I agree that Christopher Wheeldon is a poor choice to stage a show about Michael Jackson.  At no time in his career has he exhibited any knowledge or  interest in black American popular entertainment,  and his work has not exhibited any black influences.   (It's not just because he's British.  British musicians,  Mick Jagger,  Eric Clapton,  Steve Winwood and many others,  are well-known for taking inspiration from their assiduous study of black American musical forms.)  It's a great frustration to African Americans that people outside of our community are assumed to be better qualified than we are to tell our stories.  I wonder if Wheeldon has ever been to Gary,  Indiana or even knows where it is?  One afternoon there would tell you more about Michael Jackson and his family's drive and desire to succeed than any book.

But I am saddened,  frustrated and angered at the unceasing attacks on Michael Jackson,  a man who has been dead for ten years,  by liars and grifters whose allegations can be debunked by anyone who took high school journalism.  The scary part is that the mainstream media is completely aware that Robson and Safechuck are lying,  but the attempt to destroy the Jackson legacy suits their agenda.  Harvey Weinstein was known to pay tabloids to run negative stories on Jackson to deflect attention from his sexual misdeeds.  He still has friends in high places who are shaping the current negative,  united by their hatred and jealousy of the skinny black kid from Indiana  who is known and loved around the world.  (After this mockumentary  was released,  sales of Jackson's music and views of his videos went way up.)

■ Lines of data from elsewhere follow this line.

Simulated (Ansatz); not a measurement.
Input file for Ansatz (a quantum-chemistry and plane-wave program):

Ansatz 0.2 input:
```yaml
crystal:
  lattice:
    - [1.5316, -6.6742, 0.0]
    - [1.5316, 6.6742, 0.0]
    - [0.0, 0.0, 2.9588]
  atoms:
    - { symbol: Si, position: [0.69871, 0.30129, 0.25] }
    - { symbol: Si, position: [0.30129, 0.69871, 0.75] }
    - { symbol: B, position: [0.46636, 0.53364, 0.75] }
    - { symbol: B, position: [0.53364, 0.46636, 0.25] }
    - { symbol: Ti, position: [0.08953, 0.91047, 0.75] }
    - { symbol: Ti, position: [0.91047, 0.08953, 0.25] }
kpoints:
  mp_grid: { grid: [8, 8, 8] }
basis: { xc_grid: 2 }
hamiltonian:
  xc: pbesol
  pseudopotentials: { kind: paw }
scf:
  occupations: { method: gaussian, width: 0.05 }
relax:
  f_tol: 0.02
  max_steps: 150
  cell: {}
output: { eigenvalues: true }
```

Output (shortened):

Contrary to what is stated above,  other than defending Jackson's estate in court,  where Robson and Safechuck have been turned away multiple times,  the executors have done almost nothing to defend him.  It's his fans who have done the heavy lifting;  one young man from New Zealand,  with very little money,  produced such a polished defense of Jackson,  HBO assumed it had been made by the estate and cited it in their answer to the non-disparagement lawsuit against them.  Fans in France,  where there are laws against defaming the dead,  are suing the director Dan Reed for the symbolic sum of one euro.  Paradoxically,  right wing commentators such as John Ziegler and YouTube pundit Razorfish,  who are not Jackson fans at all,  have been the most vocal in defending him against Robson and Safechuck's ludicrous claims.

Anyone who believes that Michael Jackson  was guilty will no doubt continue to do so,  despite the total lack of any evidence.  But I am dismayed that Wheeldon and esteemed playwright Lynn Nottage would participate in the Broadway project when they obviously think he was a terrible "deeply-flawed"  human being.  I'm even more dismayed that they're getting paid by the Jackson estate,  which didn't  do their homework  or just didn't  care.  The Jackson children should pull the plug on this travesty,  but they have no say in how their father's affairs are administered.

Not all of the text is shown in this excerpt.